This article was originally published
in the Internet Express on March 19, 1998.

Legacy of a Leader

Collection offers glimpse
into the life of Eric Williams

PERSONAL glimpses into the life of this country's first prime minister are part of the package of memorabilia in the Eric Williams which officially opens on Sunday at the University of the West Indies (UWI), St. Augustine.

Included in the collection is a three-dimensional re-creation of the study in which the late leader spent many of his waking hours.

According to daughter Erica Williams Connell, who is spearheading this landmark project, there will be "a sense of use and immediacy, as though he had been working there and had merely stepped out of the room for a few moments."

"All of his personal memorabilia, for example, will be situated on his desk, just as it was when he was alive and the glorious confusion of his work space will be visible for all to see and marvel at how he was able to accomplish so much with such apparent disorganization," she wrote recently, detailing that aspect of the collection.

Other displays will cover the important periods in Dr Williams's life-the boy, student, academic, politician, statesman and father-including his attempted resignation in 1973. The latter will be represented through, among other things, a copy of the resignation letter he had planned to send to Queen Elizabeth II.

Visitors to the collection will be able to see the scramble phone he used for security purposes during the 1970 revolution.

The sofa on which Dr Williams died on March 31, 1981, is also part of the display along with four books of condolences written to Written Connell and six condolence books written to the government.

These items will be contained in three rooms, including a research library, a museum and te re-creation of the late leader's study.
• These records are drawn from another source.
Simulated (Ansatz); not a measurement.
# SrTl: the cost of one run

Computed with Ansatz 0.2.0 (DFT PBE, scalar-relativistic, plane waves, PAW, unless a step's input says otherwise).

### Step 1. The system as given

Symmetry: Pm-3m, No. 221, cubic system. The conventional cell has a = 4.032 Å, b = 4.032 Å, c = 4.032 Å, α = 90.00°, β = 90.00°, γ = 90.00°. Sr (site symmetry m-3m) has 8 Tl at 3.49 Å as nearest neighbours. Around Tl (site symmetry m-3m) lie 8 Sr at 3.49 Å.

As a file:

According to Williams Connell, the launch of the Eric Williams Memorial Collection is just one phase of an ongoing project dedicated to the former prime minister. A two-volume Finders Guide to the collection will be published later this year and there are plans for a national logo competition to design a symbol for the collection.

She said: "If it materialises as I have long visualised, for 17 years in fact, then it will be the only one of its kind in the Caribbean and we are all acutely conscious that here, we are not simply building an exhibit, but creating history...

"At the very least, we would have preserved a part of our past, our heritage, for future generations to ponder."

The collection will be officially launched on Sunday by Prime Minister Basdeo Panday and former United States Joint Chief of Staff, General Colin Powell.

Among those in attendance will be nine university scholars-Professor Colin Palmer, Princeton University; Dr Anna Maria Evans, State University, New York; Dr Linda Heywood, Howard University; Dr Sandra Pouche-Paquet, Miami University; Dr Anthony Bryan, Miami University; Dr Andrew O'Shaughnessy, University of Wisconsin; Dr Selwyn Cudjoe, Wellesley College and Dr Clem, London University.